Off-Grid Transmissions
I’ve been writing dystopian fiction for years now. Dark, bleak, systems-collapsing-under-their-own-weight kind of stuff. The kind where surveillance isn’t just watching—it’s managing. Where compliance isn’t enforced with jackboots but with service denial. Where resistance doesn’t look like revolution; it looks like deliberate inaction, like becoming illegible to the machine.
I love dystopian fiction. I also hate it.
I love it because it’s honest about power. It doesn’t pretend systems care about you. It doesn’t dress up control as care or frame exclusion as optimization. Dystopian fiction says the quiet part loud: this could get so much worse, and here’s exactly how.

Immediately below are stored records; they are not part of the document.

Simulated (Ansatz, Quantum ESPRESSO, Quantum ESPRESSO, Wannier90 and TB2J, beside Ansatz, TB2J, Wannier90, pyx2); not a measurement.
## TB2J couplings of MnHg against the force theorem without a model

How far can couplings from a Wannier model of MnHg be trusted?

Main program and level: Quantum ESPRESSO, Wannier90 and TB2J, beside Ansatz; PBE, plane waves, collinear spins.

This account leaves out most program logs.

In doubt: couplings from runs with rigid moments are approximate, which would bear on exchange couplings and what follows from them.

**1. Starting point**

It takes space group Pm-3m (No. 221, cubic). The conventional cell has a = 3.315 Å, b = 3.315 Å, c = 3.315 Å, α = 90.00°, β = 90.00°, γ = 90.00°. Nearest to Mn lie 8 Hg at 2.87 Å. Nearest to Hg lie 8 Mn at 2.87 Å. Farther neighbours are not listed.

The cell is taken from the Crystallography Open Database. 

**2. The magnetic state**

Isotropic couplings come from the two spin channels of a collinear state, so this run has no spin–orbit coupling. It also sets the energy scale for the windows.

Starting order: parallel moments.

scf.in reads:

I hate it because I keep opening the news and finding my manuscript.
When Reality Outpaces Fiction
My novel, Optimal State, centers on Vera—a data analyst who discovers that the Wellness Protocol she helped build doesn’t just score citizen behavior. It manipulates it. Environmental controls. Service restrictions. Algorithmic punishment disguised as neutral assessment. The system doesn’t need violence when it can simply make you disappear from legibility. Off-grid. Unscored. Unmeasured. Which sounds like freedom until you realize it also means: unhoused, unbanked, unemployable.
I wrote this as speculative fiction.
Then I watched:
Deportees sent to Guantanamo with no charges, just algorithmic suspicion
A “government efficiency department” that deleted its own fraud receipts when reporters caught the lies
Refugee programs suspended by executive order, judicial rulings ignored
Mass tracking systems for hundreds of thousands of children marked for deportation
Backdoor access to encrypted data, with legal gag orders so you’ll never know you’re compromised
Climate data scrubbed from government websites
Job postings censored for “wrong” academic perspectives
Broadcast networks cutting dissent from the feed so American viewers see a different reality than the rest of the world
I’m not writing speculative fiction anymore. I’m writing commentary with a six-month lag.
The Aesthetic of Collapse
Here’s what I’ve learned: dystopia doesn’t arrive with drama. It arrives with bureaucracy. With budget cuts and terms of service updates. Quiet terminations and cancelled town halls. Systems that just stop working for certain people, and nobody asks why.
Not cinematic. Administrative.
And that’s what makes it so goddamn effective.
The surveillance is monetized. The control isn’t violent but rather, convenient—until it isn’t. The exclusion is… absence. Services you can’t access. Spaces you can’t enter. A dashboard where your metrics determine your worth, and the algorithm won’t explain why you dropped three points overnight.
Why I’m Here
Off-Grid is where I’m going to document this unraveling. Some of it will be fiction—excerpts from Optimal State and whatever bleak stories I’m working on. Some of it will be observation—the daily dystopian notes on what’s happening in real time, reframed through the lens of systemic collapse.
Because here’s the thing about dystopian fiction: it’s not prophecy. It’s pattern recognition.
And the patterns are getting harder to ignore.
If you’re here, you’ve probably noticed them too. The slow grind. The increasing absurdity masking genuine horror. The sense that we’re watching systems fail in real time while being told everything is optimal.
Welcome. It’s bleak here. But at least we’re paying attention.